My proposal would be to use ISI's pubby version with a similar configuration, but move URL rewriting and redirection up into the ISI instance. Without ISI's pubby, you would need 14 instances (pubby is that naive). Likewise if we can't avoid having some apache/ngnix instance doing routing, it may as well be owned and maintained in the hosting environment.

Adding a "Thar be dragons" to the apache config header would be optional.

(EFC)

cbutcosk commented 7 years ago

I had some time to work up a spec configuration for Apache in https://github.com/ColbyMuseum/aac-url-rewrite. It's pretty lightweight, using an apache module for just this use case: a simple inbound hostname to proxy destination mapping from a text file.

Hostnames would have to be added there and in the Pubby instance's configuration after an instituion registers the DNS of their branded hostname, but otherwise deployment and custom configuration is minimal.

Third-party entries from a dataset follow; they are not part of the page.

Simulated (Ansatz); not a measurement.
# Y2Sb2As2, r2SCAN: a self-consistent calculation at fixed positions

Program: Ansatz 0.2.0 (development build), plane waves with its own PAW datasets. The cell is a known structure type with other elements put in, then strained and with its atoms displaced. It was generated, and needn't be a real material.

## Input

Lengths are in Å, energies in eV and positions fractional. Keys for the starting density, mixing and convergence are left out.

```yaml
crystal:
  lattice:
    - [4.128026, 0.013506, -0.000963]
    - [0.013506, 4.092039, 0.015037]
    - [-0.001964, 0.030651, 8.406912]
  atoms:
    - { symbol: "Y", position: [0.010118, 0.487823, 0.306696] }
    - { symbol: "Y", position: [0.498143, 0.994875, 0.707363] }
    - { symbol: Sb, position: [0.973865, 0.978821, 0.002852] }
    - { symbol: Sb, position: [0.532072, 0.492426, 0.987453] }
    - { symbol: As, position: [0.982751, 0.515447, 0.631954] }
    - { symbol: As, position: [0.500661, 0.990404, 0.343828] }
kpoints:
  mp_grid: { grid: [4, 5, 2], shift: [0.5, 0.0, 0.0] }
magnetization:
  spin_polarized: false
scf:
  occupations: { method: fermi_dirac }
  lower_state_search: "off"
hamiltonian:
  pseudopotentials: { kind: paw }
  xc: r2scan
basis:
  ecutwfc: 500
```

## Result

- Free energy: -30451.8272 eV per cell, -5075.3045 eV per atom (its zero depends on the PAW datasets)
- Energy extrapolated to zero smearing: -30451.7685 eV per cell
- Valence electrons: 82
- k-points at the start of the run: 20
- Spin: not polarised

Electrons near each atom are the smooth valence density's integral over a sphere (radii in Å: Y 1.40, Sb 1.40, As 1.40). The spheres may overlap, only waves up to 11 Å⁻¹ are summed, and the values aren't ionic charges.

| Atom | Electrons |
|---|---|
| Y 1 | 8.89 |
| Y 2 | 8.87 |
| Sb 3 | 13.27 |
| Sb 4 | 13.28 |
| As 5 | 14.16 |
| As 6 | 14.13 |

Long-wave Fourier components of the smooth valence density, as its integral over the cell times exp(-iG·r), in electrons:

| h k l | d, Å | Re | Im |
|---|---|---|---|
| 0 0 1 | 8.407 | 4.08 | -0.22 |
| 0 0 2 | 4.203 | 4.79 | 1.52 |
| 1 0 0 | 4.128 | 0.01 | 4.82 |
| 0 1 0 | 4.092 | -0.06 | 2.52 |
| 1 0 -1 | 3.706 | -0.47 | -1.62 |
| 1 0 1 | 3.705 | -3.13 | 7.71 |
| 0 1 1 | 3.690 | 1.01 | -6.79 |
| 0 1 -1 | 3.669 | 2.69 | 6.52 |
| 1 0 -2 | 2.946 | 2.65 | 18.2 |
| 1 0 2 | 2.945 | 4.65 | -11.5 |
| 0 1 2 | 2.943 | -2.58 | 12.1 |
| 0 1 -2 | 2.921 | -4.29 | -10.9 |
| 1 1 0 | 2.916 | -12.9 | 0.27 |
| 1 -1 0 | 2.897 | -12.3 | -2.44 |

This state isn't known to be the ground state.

VladimirAlexiev commented 7 years ago

hi @cbutcosk great work! In that repo you mention "Each instituion still needs a multiURIMapping entry in the pubby configuration." Googled this and figured out it's ISI's addition to pubby:

conf:multiURIMapping is in conf:dataset and Pubby supports multiple datasets, so it's a matter of passing the full request URL to it. And I think this is what your work does

VladimirAlexiev commented 7 years ago

@caknoblock @cbutcosk @workergnome What's the status of this issue? Tested http://data.crystalbridges.org/object/108 and the URL (in the address bar) is still rewritten to non-branded. (This test value is from https://github.com/american-art/PUAM/issues/30)